Reading a file as a ByteArray?
Import[..., "String"]
and Export[..., "String"]
are meant precisely for this and will not cause problems. This is guaranteed to give you "character codes" between 0..255, and the string can represent the file contents exactly.
This differs significantly from Import[..., "Text"]
which will handle character encodings, line endings, etc. and is meant for text, not for arbitrary binary data.
I have not used ByteArray
and I am not sure about its purpose, but I got the impression that it is meant for the cryptography functionality as I couldn't find any other high-level functions that work with it. It does work with basic list manipulation functions though.
I know I can later apply ByteArray to the result of Import, but I would prefer to not use so much memory intermittently.

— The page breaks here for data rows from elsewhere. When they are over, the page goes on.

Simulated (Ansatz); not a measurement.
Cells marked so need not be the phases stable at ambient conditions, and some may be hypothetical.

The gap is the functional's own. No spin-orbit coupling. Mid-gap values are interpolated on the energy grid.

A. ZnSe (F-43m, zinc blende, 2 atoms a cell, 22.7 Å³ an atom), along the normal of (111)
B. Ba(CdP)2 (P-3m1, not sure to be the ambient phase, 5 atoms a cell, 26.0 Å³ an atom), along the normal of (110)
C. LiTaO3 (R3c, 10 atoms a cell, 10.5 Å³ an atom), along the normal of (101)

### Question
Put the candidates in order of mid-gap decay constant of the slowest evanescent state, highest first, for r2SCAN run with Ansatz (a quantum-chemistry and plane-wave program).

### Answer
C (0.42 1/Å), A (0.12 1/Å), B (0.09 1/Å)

How about reading in chunks, and packing each chunk into a ByteArray
, to avoid high memory usage?
chunkSize = 300*1024; (* 300 kB due to the size of my test file *)
stream = OpenRead["file.pdf", BinaryFormat -> True];
ba = Join @@ First@Last@Reap@While[True,
res = BinaryReadList[stream, "Byte", chunkSize];
If[res === {}, Break[]]; (* there was no more data to read *)
Sow[ByteArray[res]]
]
Close[stream]
You can use the new in M11.3 function ReadByteArray
:
path = ExampleData[{"TestImage", "Mandrill"}, "FilePath"];
MaxMemoryUsed[ba = ReadByteArray[path]] //AbsoluteTiming
Head[ba]
{0.000439, 723768}
ByteArray
It seems that using new in version 11.2 StringToByteArray
you can reduce the memory requirements:
file = ExampleData[{"TestImage", "Mandrill"}, "FilePath"];
byteList = BinaryReadList[path];
string = Import[path, "String"];
byteList // ByteCount
string // ByteCount
byteArray = StringToByteArray[string]; // MaxMemoryUsed
byteArray
5024024 945208 945504
As one can see from the above, String
requires 5 times lesser memory than packed array of integers returned by BinaryReadList
while StringToByteArray
(without second argument) takes only a tiny amount of additional memory.
A more memory efficient representation of the data can be obtained by specifying "ISO8859-1"
encoding by the cost of increasing intermediate memory requirements:
byteArray2 = StringToByteArray[string, "ISO8859-1"]; // MaxMemoryUsed
byteArray2
1573240
Hence it would be useful to have an option to import a file as ByteArrray
directly.
String does store multibyte variable length characters (utf-8 style), right? It's not just a wchar_t/short/int array, is it?
Citing Itai Seggev:
We internally encode strings in a variant of UTF-8. Now, of course, any byte can be faithfully converted to/from ISO8859-1, but that encoding only equals UTF-8 for the lower 7 bits. For other values, you need to use multiple bytes per character. So using a string to store byte data is both less space efficient and time efficient (since you need to ensure to correct conversion between the two encodings.)